Traditional acquisition strategies rely on marketing to generate leads and sales to close leads.  Marketing is delivered to prospects through the web, trade shows, direct marketing and various media. As interest is shown, a lead is created and passed on to sales for follow-up.  In our experience, this method of lead development has generally proven to be ineffective.

Experience shows us that not all leads represent prospects that are ready to buy, and the follow-up process is often lengthy and tedious.  Consequently, these leads are often set aside, lost in transition or languish in the pipeline while the sales team focuses on the ones they feel have the greatest potential.  In fact, studies show that 60% of leads are not being followed up by sales and actually expire in the first 6 months due to a lack of proper follow-up and development. How many times have you heard this: “I’ve left 4 or 5 messages and they haven’t called me back.  It just isn’t a good lead.”  ‘Left message’ is often the most common lead status in a CRM system.  Conversely, our own research shows that long-term leads (those prospects that are interested but not ready to buy) are extremely valuable and the greatest source of future sales. Companies can gain a distinct competitive advantage by engaging a prospect before a formal vendor evaluation process is initiated. They can discover valuable information that can be used in the sales process, gain access to key executives and can often help to design or influence the RFP.

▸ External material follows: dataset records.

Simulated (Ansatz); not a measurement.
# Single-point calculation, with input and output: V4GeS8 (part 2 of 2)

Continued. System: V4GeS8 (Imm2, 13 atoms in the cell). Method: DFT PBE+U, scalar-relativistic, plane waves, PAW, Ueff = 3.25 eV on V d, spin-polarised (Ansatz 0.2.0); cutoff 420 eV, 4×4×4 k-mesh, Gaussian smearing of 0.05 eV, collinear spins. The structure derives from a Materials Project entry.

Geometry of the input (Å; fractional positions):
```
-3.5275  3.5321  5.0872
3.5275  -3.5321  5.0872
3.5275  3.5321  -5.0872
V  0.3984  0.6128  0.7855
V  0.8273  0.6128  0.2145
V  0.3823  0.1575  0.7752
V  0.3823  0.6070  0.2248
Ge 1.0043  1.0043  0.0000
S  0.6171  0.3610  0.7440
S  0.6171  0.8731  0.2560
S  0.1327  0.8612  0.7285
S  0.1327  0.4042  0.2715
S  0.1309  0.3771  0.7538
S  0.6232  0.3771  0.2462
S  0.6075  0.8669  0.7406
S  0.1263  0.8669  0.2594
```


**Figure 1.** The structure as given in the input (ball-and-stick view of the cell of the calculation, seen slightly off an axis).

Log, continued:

The first thing we do to help our clients develop long term leads is to take sales out of the process. We firmly believe that sales people should be totally focused on closing business by working with prospects that are ready to buy. It’s much more efficient to have five good salespeople, with full pipelines, working 100% of their time managing active sales situations; than six or seven salespeople doing both sales and lead development. In fact, our clients pay for lead development by substituting the cost of a low producing salesperson with two or more lead developers.

We refer to lead development as “Nurture Marketing.” Essentially, we are nurturing and creating a relationship with the prospect prior to an RFP being issued.  We found that it is more efficient and cost effective to outsource nurture marketing to a firm that has specialists trained in executing the nurture marketing process and can be engaged on an hourly basis. About four years ago, we formed a relationship with M&L Marketing to provide this service and have been working with M&L to perfect the process.  Our clients have seen significant improvement in lead quality, pipeline development and lead conversion – and our clients’ sales force couldn’t be happier.

An M&L representative will typically engage a prospect by contacting the person who placed the initial inquiry. First, they determine the lead criteria such as: where the need originated inside the prospect’s organization, the prospect’s pain points and what they envision as a solution, decision time frames, buying team members and budget information. After researching the prospect’s organizational hierarchy the M&L nurture marketing specialist will reach out to relevant executives in order to gain further insight into the prospect’s business issues and challenges. Throughout the nurture process key people within the prospect’s organization are provided with our client’s informational tools, like white papers and product data, and “best practices.” As business intelligence is gathered, the M&L representative will update all internal databases and remain in constant contact with the sales person who will be assigned the lead. It is important that the nurture marketing specialist and the sales person, who will be assigned the lead, work closely together.

When the prospect is ready to engage in a sales process they are highly developed and passed to sales without disruption. The results – revenue and sales conversion rates are significantly improved.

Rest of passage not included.